GDevelop 4/5 Differences and Importing GD4 to GD5 and Slope Climbs

Hello,

First, apologies if this is the wrong subforum, I’m not used to the change.

Anyways, I’ve been using GDevelop since 2015, and I have stuck with GD4 because I have been working on a huge project and didn’t want to start over by swapping to GD5. Since the new forums came out, I’m having some trouble finding old topics (if they are still saved anywhere) and am looking for a list of differences between the engines (I think there was one before). Is there any list somewhere that can help guide me?

My main goal is to swap to GD5 for the features that GD4 lacks (being export options primarily) but I desperately need some of the native extensions such as lights and particles. Last time I checked, it lacked a bunch of old features but could at least import a json native file, so I can load my game but I cannot have my old existing extensions work.

One final small question: is there any way I can make slopes work with a platform player (ex. changed angle platform object, player climbs perfectly)? I found in newer versions past 2016 this breaks, and I don’t know why. I’ve tried disabling ledge grab and increasing max angle, but no success

Hi,
I don’t know if there’s such a thread that compares GD4 and GD5, but I think all the old topics are still there.
There are particles in GD5, but I don’t think there are lighting options at the moment.

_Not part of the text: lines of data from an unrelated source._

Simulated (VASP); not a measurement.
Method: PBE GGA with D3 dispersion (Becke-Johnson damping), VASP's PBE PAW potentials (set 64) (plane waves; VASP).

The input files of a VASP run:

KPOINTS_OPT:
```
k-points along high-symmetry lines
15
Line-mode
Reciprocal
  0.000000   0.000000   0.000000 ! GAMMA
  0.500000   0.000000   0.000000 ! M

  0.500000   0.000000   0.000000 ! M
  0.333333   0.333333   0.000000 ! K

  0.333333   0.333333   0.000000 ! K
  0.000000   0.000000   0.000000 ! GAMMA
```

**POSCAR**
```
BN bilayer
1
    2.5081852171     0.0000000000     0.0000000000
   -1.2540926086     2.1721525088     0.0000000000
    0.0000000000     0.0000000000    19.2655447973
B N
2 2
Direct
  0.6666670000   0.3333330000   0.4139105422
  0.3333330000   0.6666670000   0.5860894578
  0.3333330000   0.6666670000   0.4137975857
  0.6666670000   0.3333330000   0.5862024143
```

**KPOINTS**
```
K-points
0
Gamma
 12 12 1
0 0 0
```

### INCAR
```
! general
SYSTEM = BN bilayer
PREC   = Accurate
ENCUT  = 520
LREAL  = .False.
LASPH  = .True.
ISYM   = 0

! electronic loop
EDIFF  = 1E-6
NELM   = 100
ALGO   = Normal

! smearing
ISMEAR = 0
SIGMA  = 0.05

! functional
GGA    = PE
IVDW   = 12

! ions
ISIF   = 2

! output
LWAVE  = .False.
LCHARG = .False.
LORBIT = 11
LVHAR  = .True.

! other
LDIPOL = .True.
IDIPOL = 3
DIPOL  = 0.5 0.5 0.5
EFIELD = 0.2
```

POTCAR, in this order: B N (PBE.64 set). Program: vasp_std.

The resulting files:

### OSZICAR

Regarding angled platforms, you can go to the Showcase section and check out the project called “not-a-vania” by @Silver-Streak

As far as slopes, the way I did it was: Make a flat platform object (red box). Stretch it horizontally to the width you need (roughly). Then use the angle setting on the object to rotate it to match the slope you want. Set it to the platform behavior. Then at the start of the scene, set that object’s opacity to 0.

Basically, I made my levels in tiled, and did all of my collision objects/platforms as separate objects. This allowed me to more rapidly make the level, as well as tweak collision as needed rather than it being 1:1 to the image itself.